News Detail

April 08, 2011

Slate.com editor David Plotz will deliver “Celeb Baby Bump: Pregnant Oscar Winner Natalie Portman (PHOTOS)—How to Make Great Web Journalism in an Age of Content Farms, Search Engine Optimization, and Idiotic Celebrity Slideshows,”  the 2011 Muriel and Clarence J. Caulfield Memorial Lecture, on Thursday, April 14, at 5 p.m. at Loyola University Maryland. The event, which takes place in McGuire Hall on Loyola’s North Charles Street campus, is free and open to the public.

Plotz, one of Slate’s original employees, joined the organization in 1996. Since then, he has held a variety of positions there including staff writer, political columnist, Washington editor, and deputy editor. He was named editor in 2008.

Prior to joining Slate, Plotz worked as a writer and editor at Washington City Paper. He has also written for the New York Times Magazine, Harper’s, Reader’s Digest, Rolling Stone, New Republic, Washington Post, and GQ, among other publications. He is the author of a national bestseller, Good Book: The Bizarre, Hilarious, Disturbing, Marvelous, and Inspiring Things I Learned When I Read Every Single Word of the Bible, and The Genius Factory: The Curious History of the Nobel Prize Sperm Bank. Plotz also edited The Best of Slate: A Tenth Anniversary Anthology.

In addition to his written work, Plotz has appeared on The Colbert Report, The View, and Good Morning America, among other programs. He has won the National Press Club’s Hume Award for Political Reporting, the Online Journalism Award, and the Lowell Thomas Award for Travel Writing. He was also a National Magazine Award finalist.

A 1992 graduate of Harvard College, Plotz lives in Washington, D.C., with his wife, the journalist Hanna Rosin, and their three children.

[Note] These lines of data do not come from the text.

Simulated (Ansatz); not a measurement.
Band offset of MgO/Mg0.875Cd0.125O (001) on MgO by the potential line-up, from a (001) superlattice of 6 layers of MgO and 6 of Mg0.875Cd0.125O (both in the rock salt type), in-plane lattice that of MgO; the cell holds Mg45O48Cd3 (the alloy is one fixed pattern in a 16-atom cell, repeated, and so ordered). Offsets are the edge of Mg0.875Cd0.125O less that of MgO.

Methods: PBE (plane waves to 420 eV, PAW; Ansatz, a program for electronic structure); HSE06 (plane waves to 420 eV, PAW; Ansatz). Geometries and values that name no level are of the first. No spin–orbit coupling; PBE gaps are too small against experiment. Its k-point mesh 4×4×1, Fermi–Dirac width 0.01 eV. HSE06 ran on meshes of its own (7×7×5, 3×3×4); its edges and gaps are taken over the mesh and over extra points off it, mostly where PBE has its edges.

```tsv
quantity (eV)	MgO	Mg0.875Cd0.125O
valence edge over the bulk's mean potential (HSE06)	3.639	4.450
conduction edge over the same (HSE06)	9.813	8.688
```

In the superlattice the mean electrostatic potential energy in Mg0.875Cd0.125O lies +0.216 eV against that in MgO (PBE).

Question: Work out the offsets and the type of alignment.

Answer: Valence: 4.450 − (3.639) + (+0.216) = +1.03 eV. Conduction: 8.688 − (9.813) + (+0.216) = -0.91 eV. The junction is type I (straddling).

The Caulfield Lecture series at Loyola was established by the family of Clarence J. Caulfield, a 1922 alumnus who spent 26 years as an editor at The Baltimore Sun and was a mentor to such prominent writers as J. Anthony Lukas and Russell T. Baker. Hosted by the communication department, the Caulfield Lecture brings journalists and commentators of national stature to Loyola every year. CNN correspondent Frank Sesno delivered last year’s Caulfield Lecture, “Lose the News, Lose the Game: Reinventing Journalism to Win.”